Shame the editors and staff of Gay Times never learned one decent thing of manners and decent attitude towards their advertisers and were the most awful - appalling company to do business with as an advertiser - Millivres Ltd.

APPALLING SERVICE OFFERED AND DAMNED RUDE AS WELL - ... and Bryans reaction to HIS mistake, was to take responsibility, to apologise and to offer reccompence - and this was professional, competant and polite.


I was impressed.


A while later he came round to my flat and - like a lot of gay men - we had sex and became friends.

We were members of a group I was the Chairman of back then, 'The London Gay Naturist ' and he would help by hosting the occasional event at his flat and then every other month it would be at mine and we would get 20 - 35 members attend.


He got sick of the gay world in the UK and moved to Amsterdam and ran his own bar and small guest house above and I stayed there one time and did share a laugh with him and Tony ... his partner who I also knew - and it was with a heavy heart that I heard of his death and how little the gay media of the time reponded. You see, Bryan spoke his mind and many MANY on the LGBTQ scene CANNOT STAND ANYONE TELLING THE TRUTH.

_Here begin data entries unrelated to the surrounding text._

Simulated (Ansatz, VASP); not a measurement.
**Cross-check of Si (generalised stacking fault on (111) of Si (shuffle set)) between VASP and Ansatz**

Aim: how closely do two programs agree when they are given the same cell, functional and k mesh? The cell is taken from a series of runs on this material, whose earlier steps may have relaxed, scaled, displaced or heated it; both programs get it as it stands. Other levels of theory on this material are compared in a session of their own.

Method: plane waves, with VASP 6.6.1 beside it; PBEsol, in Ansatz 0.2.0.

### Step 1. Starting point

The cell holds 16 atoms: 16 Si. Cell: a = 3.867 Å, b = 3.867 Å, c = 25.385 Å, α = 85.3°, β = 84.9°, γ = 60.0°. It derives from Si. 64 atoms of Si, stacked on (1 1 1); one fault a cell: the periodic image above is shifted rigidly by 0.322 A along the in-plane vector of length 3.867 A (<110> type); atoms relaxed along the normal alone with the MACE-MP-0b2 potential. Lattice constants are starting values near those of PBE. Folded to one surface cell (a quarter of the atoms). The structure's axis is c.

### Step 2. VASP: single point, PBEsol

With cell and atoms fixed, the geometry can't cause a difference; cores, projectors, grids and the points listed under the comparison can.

Especially when it is about the shallow vacuous queens, the agressive bull dykes - the flagrant abuses thrown by gay people at gay people and the general fuck up that he saw was the way many on the gay scene behaving towards each other which he saw as disgraceful and unhelpful in our march towards equality.


And he was right.

The gay community has never really fought in the same arena together and there has always been infighting within groups and organisations and it seems no cohesion between - and it is this infighting that constantly causes friction and seperation and where everyone wants to lead and to be heard but where most have nothing to say but to complain they are not being heard when - as stated, they have nothing to say and this interupts those of us - like bryan - from speaking up with a knowledge and a wisdom TO HELP but it is those silly shallow people who ruin it by complaining all the time and slowing all work down to a crawl so they can get some attention, when Bryan knew, it is not about who says what or who gets the praise, -

IT IS THAT IS SAID AND SOMETHING CHANGED AND TO HELL WITH EGO - JUST SAY WHAT NEEDS TO BE SAID AND LETS WORK TOGETHER FOR CHANGE.


But some could not stand that and it ruined the gay community and held us back and still continues to hold us back.


Bryan spoke up.

Bryan was not a shy puppy.

Leather Master to the end, he was not afraid of anyone or anything.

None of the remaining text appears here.